Key Takeaway:
Day 1 built the foundation (data types, relational vs. non-relational, OLTP vs. OLAP, intro to Cosmos DB & Fabric).
Day 2 expanded into file formats, optimized engines (Spark, Databricks), real-time analytics, and integrated solutions (Fabric + Power BI + Event Stream).
Together, the two days gave a holistic view of Azure’s data services ecosystem, showing how raw data flows from ingestion → governance → analytics → visualization.
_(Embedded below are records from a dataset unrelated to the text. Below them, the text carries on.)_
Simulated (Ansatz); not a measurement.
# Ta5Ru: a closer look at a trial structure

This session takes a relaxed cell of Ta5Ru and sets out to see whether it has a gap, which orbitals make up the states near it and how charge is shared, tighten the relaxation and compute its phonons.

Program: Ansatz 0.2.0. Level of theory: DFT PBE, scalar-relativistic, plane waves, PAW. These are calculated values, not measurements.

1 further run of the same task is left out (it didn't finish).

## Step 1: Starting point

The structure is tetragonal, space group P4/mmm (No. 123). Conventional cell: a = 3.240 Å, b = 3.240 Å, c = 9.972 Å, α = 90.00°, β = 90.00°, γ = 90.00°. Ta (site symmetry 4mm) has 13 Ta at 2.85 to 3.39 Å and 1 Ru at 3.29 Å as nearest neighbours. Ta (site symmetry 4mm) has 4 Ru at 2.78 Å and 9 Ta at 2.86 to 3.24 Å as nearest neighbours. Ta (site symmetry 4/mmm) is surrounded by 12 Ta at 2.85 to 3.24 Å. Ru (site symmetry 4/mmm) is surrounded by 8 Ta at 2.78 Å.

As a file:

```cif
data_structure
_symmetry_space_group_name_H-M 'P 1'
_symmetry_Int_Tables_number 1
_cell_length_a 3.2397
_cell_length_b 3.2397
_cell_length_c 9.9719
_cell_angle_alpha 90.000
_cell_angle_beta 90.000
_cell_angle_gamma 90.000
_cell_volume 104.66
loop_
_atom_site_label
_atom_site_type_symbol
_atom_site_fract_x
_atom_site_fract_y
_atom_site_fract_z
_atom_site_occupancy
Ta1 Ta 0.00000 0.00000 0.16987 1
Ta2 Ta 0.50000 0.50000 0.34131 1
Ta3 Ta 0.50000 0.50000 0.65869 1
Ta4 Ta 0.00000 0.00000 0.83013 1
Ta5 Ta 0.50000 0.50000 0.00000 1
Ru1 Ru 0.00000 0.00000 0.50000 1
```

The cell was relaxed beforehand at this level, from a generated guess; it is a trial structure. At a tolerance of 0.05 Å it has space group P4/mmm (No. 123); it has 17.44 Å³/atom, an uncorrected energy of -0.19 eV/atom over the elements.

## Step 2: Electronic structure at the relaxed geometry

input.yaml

📅 Azure Data Fundamentals (DP-900) Virtual Training
​​​​Day 1 – March 19, 2025:
Core Data Concepts & Non-Relational Foundations
1. Data Types & Formats
-
Structured → rows/columns in CSV or relational DBs.
-
Semi-Structured → JSON (web APIs, system exchange), XML (finance/healthcare), flexible schemas.
-
Unstructured → text, audio, video; massive insights but complex to process.
-
Optimized Formats → Avro (streaming), ORC/Parquet (compressed, efficient for analytics).
-
Blob Storage → binary objects for media & large files.
2. Database Models
-
Relational (OLTP/OLAP): ACID compliance, referential integrity, star schemas for analysis.
-
Non-Relational: key-value, document, columnar; used for flexible/large-scale scenarios like social media.
3. Core Concepts
-
ETL Pipelines → Extract, Transform, Load for preparing clean data.
-
SQL Essentials → Views, stored procedures, indexes; trade-offs of Azure SQL DB vs. SQL Server vs. MariaDB.
-
Partitioning & Keys in non-relational storage for scalability & performance.
4. Azure Services Covered
-
Blob Storage & ADLS Gen2: scalable storage with directory support + analytics integration.
-
Azure Table Storage: simple NoSQL key-value store.
-
Azure Cosmos DB: multi-API, partitioned, globally distributed database.
-
Azure Synapse & Data Warehousing: structured queries, fact/dimension modeling.
-
Apache Spark & Databricks: batch + real-time analytics on massive datasets.
-
Azure Fabric: SaaS platform unifying ingestion, processing, analytics, and reporting.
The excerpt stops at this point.